It was left to Meghan McCain to change the subject.
“I think we’re all in agreement of how abhorrent all of it is, and it’s very difficult to talk about, but I’m glad we are,” she said. “I need to pivot though if you don’t mind. So let’s talk about Joe Biden.”
In an attempt at a “gotcha” moment, McCain brought up a pre-debate quote from Harris in which the senator said, “You are not going to hear me criticize Joe Biden. I think he’s a great guy.” McCain said she thinks “a lot of people are curious what happened to that promise.”
“I have no intention of attacking Joe Biden, but I am going to point out our differences of opinion on a very critical moment in the history of the United States,” Harris said calmly. She went on to explain that it was Biden’s comments about segregationist senators that prompted her to bring up the issue of busing in the debate.
“So listen, this is a presidential race,” Harris said. “And I absolutely agree and believe and maintain that we should not have personal attacks against each other, we should not be attacking each other, but we’re on a debate stage.”
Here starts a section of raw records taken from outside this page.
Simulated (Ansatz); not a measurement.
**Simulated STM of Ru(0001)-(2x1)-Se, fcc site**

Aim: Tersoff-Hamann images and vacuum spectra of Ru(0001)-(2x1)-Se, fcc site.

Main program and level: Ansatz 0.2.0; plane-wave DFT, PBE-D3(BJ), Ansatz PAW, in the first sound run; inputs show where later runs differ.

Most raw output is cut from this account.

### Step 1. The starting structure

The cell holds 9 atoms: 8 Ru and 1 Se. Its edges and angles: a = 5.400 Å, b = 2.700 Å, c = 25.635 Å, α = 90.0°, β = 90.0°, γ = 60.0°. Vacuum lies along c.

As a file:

As McCain interrupted the senator to say that a Biden adviser called her “slick and slippery,” Harris held up a finger and said, “Hold on!”
“Well, you know what?” Harris continued. “We’re on a debate stage, and if you have not prepared and you’re not ready for somebody to point out a difference of opinion about the history of segregation in our country and what was necessary to deal with that, which at that time was busing, then you’re probably not ready.”